2.13.3 Inlines

D named constants can also be defined by using inline directives, which provide a more general means of creating identifiers that are replaced by predefined values or expressions during compilation. Inline directives are a more powerful form of lexical replacement than the #define directive provided by the C preprocessor because the replacement is assigned an actual type and is performed by using the compiled syntax tree and not simply a set of lexical tokens. An inline directive is specified by using a declaration of the following form:

inline type name = expression;

where type is a type declaration of an existing type, name is any valid D identifier that is not previously defined as an inline or global variable, and expression is any valid D expression. After the inline directive is processed, the D compiler substitutes the compiled form of expression for each subsequent instance of name in the program source.
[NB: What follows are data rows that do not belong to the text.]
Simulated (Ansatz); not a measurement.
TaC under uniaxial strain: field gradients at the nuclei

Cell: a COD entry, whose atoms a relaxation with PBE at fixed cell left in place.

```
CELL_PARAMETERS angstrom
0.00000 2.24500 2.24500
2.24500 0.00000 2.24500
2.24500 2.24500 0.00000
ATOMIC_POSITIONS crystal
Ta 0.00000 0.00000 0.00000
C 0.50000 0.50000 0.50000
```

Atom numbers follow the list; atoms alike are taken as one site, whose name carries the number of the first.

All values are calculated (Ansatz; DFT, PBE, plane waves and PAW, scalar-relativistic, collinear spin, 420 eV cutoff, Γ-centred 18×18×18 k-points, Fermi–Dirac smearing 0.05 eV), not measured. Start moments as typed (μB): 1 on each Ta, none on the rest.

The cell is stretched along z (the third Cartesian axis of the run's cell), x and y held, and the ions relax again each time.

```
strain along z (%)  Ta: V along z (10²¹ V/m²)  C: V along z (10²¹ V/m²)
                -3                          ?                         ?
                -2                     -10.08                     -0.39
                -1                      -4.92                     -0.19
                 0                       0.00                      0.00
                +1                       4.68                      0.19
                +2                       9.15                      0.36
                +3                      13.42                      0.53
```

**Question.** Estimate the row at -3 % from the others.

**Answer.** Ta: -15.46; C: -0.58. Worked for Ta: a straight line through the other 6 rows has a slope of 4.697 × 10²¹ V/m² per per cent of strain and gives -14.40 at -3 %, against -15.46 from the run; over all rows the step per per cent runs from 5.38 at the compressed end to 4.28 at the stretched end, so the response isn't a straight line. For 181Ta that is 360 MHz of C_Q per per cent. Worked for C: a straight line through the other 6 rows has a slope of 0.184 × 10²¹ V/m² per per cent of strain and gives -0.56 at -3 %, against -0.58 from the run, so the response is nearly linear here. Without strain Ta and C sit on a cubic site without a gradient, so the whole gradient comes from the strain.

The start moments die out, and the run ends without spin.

For example, the following D program would trace the string "hello" and integer value 123:

inline string hello = "hello";
inline int number = 100 + 23;

BEGIN
{
  trace(hello);
  trace(number);
}

An inline name can be used anywhere a global variable of the corresponding type is used. If the inline expression can be evaluated to an integer or string constant at compile time, then the inline name can also be used in contexts that require constant expressions, such as scalar array dimensions.

The inline expression is validated for syntax errors as part of evaluating the directive. The expression result type must be compatible with the type that is defined by the inline, according to the same rules used for the D assignment operator (=). An inline expression may not reference the inline identifier itself: recursive definitions are not permitted.

The DTrace software packages install a number of D source files in the system directory /usr/lib64/dtrace/installed-version, which contain inline directives that you can use in your D programs.

For example, the signal.d library includes directives of the following form:

inline int SIGHUP = 1;
inline int SIGINT = 2;
inline int SIGQUIT = 3;
...

These inline definitions provide you with access to the current set of Oracle Linux signal names, as described in the sigaction(2) manual page. Similarly, the errno.d library contains inline directives for the C errno constants that are described in the errno(3) manual page.

By default, the D compiler includes all of the provided D library files automatically so that you can use these definitions in any D program.